Speed around an arena, avoiding walls and deadly trails in this Light Cycle minigame. Mark Vanstone has the code.
At the beginning of the 1980s, Disney made plans for an entirely new kind of animated movie that used cutting-edge computer graphics. The resulting film was 1982’s TRON, and it inevitably sparked one of the earliest tie-in arcade machines.
The game featured several minigames, including one based on the Light Cycle section of the movie, where players speed around an arena on high-tech motorbikes, which leave a deadly trail of light in their wake. If competitors hit any walls or cross the path of any trails, then it’s game over.
Players progress through the twelve levels which were all named after programming languages. In the Light Cycle game, the players compete against AI players who drive yellow Light Cycles around the arena. As the levels progress, more AI Players are added.
The TRON game, distributed by Bally Midway, was well-received in arcades, and even won Electronic Games Magazine’s (presumably) coveted Coin-operated Game of the Year gong.
Although the arcade game wasn’t ported to home computers at the time, several similar games – and outright clones – emerged, such as the unsubtly named Light Cycle for the BBC Micro, Oric, and ZX Spectrum.
The Light Cycle minigame is essentially a variation on Snake, with the player leaving a trail behind them as they move around the screen. There are various ways to code this with Pygame Zero.
In this sample, we’ll focus on the movement of the player Light Cycle and creating the trails that are left behind as it moves around the screen. We could use line drawing functions for the trail behind the bike, or go for a system like Snake, where blocks are added to the trail as the player moves.
In this example, though, we’re going to use a two-dimensional list as a matrix of positions on the screen. This means that wherever the player moves on the screen, we can set the position as visited or check to see if it’s been visited before and, if so, trigger an end-game event.
For the main draw()
function, we first blit our background image which is the cross-hatched arena, then we iterate through our two-dimensional list of screen positions (each 10 pixels square) displaying a square anywhere the Cycle has been. The Cycle is then drawn and we can add a display of the score.
The update()
function contains code to move the Cycle and check for collisions. We use a list of directions in degrees to control the angle the player is pointing, and another list of x and y increments for each direction. Each update we add x and y coordinates to the Cycle actor to move it in the direction that it’s pointing multiplied by our speed variable.
We have an on_key_down()
function defined to handle changing the direction of the Cycle actor with the arrow keys. We need to wait a while before checking for collisions on the current position, as the Cycle won’t have moved away for several updates, so each screen position in the matrix is actually a counter of how many updates it’s been there for.
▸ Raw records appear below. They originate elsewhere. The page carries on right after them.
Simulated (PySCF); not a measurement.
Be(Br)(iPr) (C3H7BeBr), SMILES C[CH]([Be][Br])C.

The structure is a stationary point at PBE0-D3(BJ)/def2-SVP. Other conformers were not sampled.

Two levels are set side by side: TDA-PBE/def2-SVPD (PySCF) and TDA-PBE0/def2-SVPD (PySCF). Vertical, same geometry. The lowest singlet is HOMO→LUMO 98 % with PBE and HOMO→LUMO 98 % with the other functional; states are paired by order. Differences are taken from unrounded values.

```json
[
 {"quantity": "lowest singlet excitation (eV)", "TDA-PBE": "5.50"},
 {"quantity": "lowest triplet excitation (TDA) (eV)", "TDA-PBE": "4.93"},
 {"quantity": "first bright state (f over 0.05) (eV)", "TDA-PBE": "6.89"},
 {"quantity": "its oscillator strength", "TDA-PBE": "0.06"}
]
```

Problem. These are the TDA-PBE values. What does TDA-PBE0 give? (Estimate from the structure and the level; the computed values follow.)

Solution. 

We can then test to see if 15 updates have happened before testing the square for collisions, which gives our Cycle enough time to clear the area. If we do detect a collision, then we can start the game-end sequence.
We set the gamestate
variable to 1, which then means the update() function uses that variable as a counter to run through the frames of animation for the Cycle’s explosion. Once it reaches the end of the sequence, the game stops.
We have a key press defined (the SPACE
bar) in the on_key_down()
function to call our init()
function, which will not only set up variables when the game starts but sets things back to their starting state.
So that’s the fundamentals of the player Light Cycle movement and collision checking. To make it more like the original arcade game, why not try experimenting with the code and adding a few computer-controlled rivals?